The Ten-Year-Old: Plus they got caught on branches when you flee from coyotes and run past trees. They seem too large to make evolutionary sense.

Me: Ah! But female deer love them. "Let me mate with the one with the biggest antlers," they think to themselves.

The Thirteen-Year-Old: Plus they're good for fighting.

Ann Marie: How come we never find any antlers around here? There are a lot of deer. They shed a lot of antlers. Where do they go? I'm going to offer a bounty this winter...

Me: Are those bucks or stags?

The Thirteen-Year-Old: Bucks. Definitely bucks. A stag would be much bigger. It would have more points on its antlers.


Note: A male fallow deer [i.e., mule or white-tail] is called a fawn in his first year; a pricket in his second; a sorel in his third; a sore in his fourth; a buck of the first head in his fifth; and a great buck in his sixth. The female of the fallow deer is termed a doe. The male of the red deer [i.e., elk] is termed a stag or hart and not a buck, and the female is called a hind.

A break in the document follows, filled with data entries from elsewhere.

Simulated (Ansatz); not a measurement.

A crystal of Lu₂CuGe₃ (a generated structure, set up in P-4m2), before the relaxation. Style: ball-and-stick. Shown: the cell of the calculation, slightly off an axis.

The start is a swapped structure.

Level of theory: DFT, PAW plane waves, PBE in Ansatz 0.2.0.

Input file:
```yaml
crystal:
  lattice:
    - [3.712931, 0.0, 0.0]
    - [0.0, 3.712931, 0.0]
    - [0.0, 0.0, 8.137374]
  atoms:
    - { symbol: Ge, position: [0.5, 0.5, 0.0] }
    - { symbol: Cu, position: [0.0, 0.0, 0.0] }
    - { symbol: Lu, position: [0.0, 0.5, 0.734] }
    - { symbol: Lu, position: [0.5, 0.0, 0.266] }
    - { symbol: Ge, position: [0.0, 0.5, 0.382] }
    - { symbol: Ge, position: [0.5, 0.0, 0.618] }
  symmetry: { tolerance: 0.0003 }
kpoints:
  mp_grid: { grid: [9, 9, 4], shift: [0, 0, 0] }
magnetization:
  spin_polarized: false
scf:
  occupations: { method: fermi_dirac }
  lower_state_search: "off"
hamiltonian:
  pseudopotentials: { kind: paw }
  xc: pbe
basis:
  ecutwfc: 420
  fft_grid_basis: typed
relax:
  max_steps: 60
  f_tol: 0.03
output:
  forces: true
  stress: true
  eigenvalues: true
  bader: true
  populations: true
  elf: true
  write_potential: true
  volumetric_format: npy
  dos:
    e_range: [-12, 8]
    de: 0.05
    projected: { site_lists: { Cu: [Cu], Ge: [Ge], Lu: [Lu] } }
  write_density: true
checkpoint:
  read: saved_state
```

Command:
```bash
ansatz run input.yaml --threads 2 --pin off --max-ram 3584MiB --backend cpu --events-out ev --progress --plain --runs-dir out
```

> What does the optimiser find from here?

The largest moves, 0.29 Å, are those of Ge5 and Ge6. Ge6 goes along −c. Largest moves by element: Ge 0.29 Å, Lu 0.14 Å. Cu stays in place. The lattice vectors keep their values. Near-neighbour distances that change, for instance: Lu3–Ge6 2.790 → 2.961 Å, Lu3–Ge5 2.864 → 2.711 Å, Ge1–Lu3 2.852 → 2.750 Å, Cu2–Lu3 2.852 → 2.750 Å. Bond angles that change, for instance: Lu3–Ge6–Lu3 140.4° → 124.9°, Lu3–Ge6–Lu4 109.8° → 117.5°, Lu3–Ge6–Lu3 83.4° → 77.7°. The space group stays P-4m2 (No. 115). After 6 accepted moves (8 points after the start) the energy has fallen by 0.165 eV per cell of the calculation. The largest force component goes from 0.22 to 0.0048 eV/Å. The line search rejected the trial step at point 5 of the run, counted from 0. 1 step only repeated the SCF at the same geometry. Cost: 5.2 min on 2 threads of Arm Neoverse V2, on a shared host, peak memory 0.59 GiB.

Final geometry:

Posted by DeLong at June 30, 2003 05:13 PM | TrackBack

Comments

Since Love makes the world goes round, big sexy antlers are worth the trouble. Deer are amazingly agile and flexible so it's quite unlikely that they'd get into any antler related difficulties.

If you spend some time in the forest, you may be lucky enough to see deer (male and female) getting on their stomachs and crawling under dense brush by way of a well developed system of paths. Very surreal looking when you first run into it ... evolution is very cool and has a wonderful sense of humour.

Posted by: Patrick Taylor on June 30, 2003 07:03 PM

We have a system of such paths running through our acre of blackberries...


Brad DeLong

Posted by: Brad DeLong on June 30, 2003 07:31 PM

Male deer engage in combat for territory, banging antlers, and attempting to sumo wrestle their opponent into submission. Sometimes this results in two deer having their antlers entangled permanently, resulting in an extremely difficult death for both.

The energy used in creating those antlers is quickly reclaimed by other woodland creatures after they are shed. Squirrels are notorious for gnawing away at antlers over the winter.

Hunters have been known to walk the woods, seeking shed antlers after deer dispose of them. They will rattle the antlers to attract competitive deer to their hunting stands.

Look for pine trees that have been abused and scraped on your property as the deer attempt to remove the velvet from their antlers.

Posted by: David Glynn on June 30, 2003 09:57 PM

I've heard of deer dying from entangling antlers with rivals but I've never seen it nor met anyone who had seen it themselves (not that I've brought it up casually in conversation either). Deer certainly die from getting caught in fences or wire so I don't think it's a "rural legend" but I wonder how common it is ...

Posted by: Patrick Taylor on July 1, 2003 04:30 AM

I've heard hunters talk about does, fawns, bucks, and spikes, but none of the other terminology. Female elk are now called cows, males are called bulls. Probably a British / American difference.

Posted by: zizka on July 1, 2003 07:50 AM

I've heard hunters talk about does, fawns, bucks, and spikes, but none of the other terminology. Female elk are now called cows, males are called bulls. Probably a British / American difference.

Posted by: zizka on July 1, 2003 07:55 AM

Dr. DeLong:

You have an acre of blackberries! Wow, I envy you! My family has had a tradition of picking blackberries every year around July 4 (when they're ripe in the NC Piedmont), but we have to scout around the green parts that are public enough that landowners don't mind us picking off them and private enough that the cops don't see us (not right off highways, for example). When do blackberries ripen where you are?

--James S. W.

Posted by: James S. W. on July 1, 2003 09:52 AM

July-August. Unfortunately, most of the blackberries are inaccessible. For some reason the children think that cutting paths into the heart of the patch with giant shears is unsporting...

Posted by: Brad DeLong on July 1, 2003 10:15 AM

Well,

No deer just now, but a stream of downy woodpeckers to the suet bars. The technical term for lots of woodpeckers is "stream" by the way.

Posted by: anne on July 1, 2003 11:17 AM

When I was single-digit young on a couple of occassions I saw deer in the woods behind my parents' house, as I was swinging in the swing in the back yard. This was in the then largely undeveloped suburbs about 30 miles north of NYC.

For decades I never saw another one, and they became sort of an exotic memory -- as the region grew and the suburbs became *very* developed, I never thought I'd see another one.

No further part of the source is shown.